Did Obama Support Stand Your Ground Laws As An Illinois Senator?


President Obama’s Stand Your Ground position is the latest of a he said/she said political dichotomy to emerge out of the Trayvon Martin case and the verdict earlier this month of “not guilty” in the trial of George Zimmerman.

At least in part, the Obama Stand Your Ground controversy stems from remarks made by the President on July 19, nearly a week after the Zimmerman verdict was rendered.

As part of a larger commentary on the case (including a lengthy rumination on living in America as a black man), Obama’s Stand Your Ground mention in part addressed racial disparity in application of the laws, which are on the books in several states.
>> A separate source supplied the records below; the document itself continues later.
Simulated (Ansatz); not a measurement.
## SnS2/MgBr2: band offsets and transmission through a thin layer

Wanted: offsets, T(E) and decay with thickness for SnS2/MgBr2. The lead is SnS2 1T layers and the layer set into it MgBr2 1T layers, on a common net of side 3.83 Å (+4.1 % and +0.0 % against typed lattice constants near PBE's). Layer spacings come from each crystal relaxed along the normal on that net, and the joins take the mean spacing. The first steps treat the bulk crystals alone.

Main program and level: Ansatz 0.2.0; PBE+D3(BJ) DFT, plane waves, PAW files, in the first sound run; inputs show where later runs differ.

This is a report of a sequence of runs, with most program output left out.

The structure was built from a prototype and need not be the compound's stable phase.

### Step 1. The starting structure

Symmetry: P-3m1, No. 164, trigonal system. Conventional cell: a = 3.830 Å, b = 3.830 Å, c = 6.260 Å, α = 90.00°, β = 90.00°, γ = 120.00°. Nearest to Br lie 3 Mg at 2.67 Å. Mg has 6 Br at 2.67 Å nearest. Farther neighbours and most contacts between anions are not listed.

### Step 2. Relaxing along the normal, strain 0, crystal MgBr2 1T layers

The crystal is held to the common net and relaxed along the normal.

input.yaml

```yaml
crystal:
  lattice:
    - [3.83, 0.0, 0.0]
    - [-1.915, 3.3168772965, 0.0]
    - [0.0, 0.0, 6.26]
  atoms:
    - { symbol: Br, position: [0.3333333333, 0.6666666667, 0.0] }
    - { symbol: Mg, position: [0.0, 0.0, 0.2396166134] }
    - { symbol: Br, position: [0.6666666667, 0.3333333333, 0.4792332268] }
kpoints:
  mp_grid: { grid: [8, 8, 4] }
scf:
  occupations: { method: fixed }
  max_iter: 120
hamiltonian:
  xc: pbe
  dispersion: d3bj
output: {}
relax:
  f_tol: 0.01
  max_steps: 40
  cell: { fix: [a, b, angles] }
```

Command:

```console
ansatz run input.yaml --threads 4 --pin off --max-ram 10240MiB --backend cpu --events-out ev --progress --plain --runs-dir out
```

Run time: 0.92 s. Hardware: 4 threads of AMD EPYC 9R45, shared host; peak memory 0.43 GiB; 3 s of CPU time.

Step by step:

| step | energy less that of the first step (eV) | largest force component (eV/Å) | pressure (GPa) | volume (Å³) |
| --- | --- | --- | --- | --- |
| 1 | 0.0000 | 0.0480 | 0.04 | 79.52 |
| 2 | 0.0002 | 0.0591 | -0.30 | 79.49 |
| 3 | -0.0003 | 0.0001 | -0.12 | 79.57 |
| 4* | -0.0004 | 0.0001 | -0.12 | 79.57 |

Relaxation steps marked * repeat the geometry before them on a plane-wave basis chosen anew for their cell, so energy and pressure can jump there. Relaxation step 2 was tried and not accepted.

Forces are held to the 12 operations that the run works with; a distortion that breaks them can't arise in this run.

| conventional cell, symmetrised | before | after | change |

The President subtly addressed opposition to examining gun laws in the wake of gun tragedy, saying:

“And for those who resist that idea that we should think about something like these ‘stand your ground’ laws, I’d just ask people to consider, if Trayvon Martin was of age and armed, could he have stood his ground on that sidewalk? And do we actually think that he would have been justified in shooting Mr. Zimmerman who had followed him in a car because he felt threatened? And if the answer to that question is at least ambiguous, then it seems to me that we might want to examine those kinds of laws.”

Many gun rights supporters have lived in fear of a “gun grab,” collectively panicking in the aftermath of the Newtown shootings as well as the Zimmerman verdict — and the right-leaning “Washington Times” asserted this week that then-Senator Obama was a supporter of early legislation like the Stand Your Ground law in Florida:

“In 2004, while a senator in Illinois, he co-sponsored legislation that allowed for the same rights… The pertinent legislation was SB 2386, amending the criminal code of 1961. It was introduced in the 93rd General Assembly session and passed into law on July 28, 2004.”

Then Slate stepped in to clarify, noting that to say Obama’s Stand Your Ground position has changed is “trolling,” and that the actual circumstance is nothing like the conservative Twittersphere claims:

“Oh, you can probably guess the twist. Illinois’s 2004 SB2386 was passed by a unanimous vote in the state Senate. It amended a self-defense law first passed in 1961. Alarm bells should be ringing at this point, because Florida was pretty famously the first state to pass a “stand your ground” law, a year after this Illinois bill. Have reporters been blowing that story? No: “Stand your ground” is substantively different than what Obama backed in Illinois. He backed a tweak to the ‘castle doctrine… ‘ ”

The site notes that Florida “takes the concept of the castle doctrine and turns it into a traveling force field of sorts,” drastically changing the ability to apply such legal use of lethal force outside of one’s castle.

Do you think Obama’s Stand Your Ground position threatens gun rights?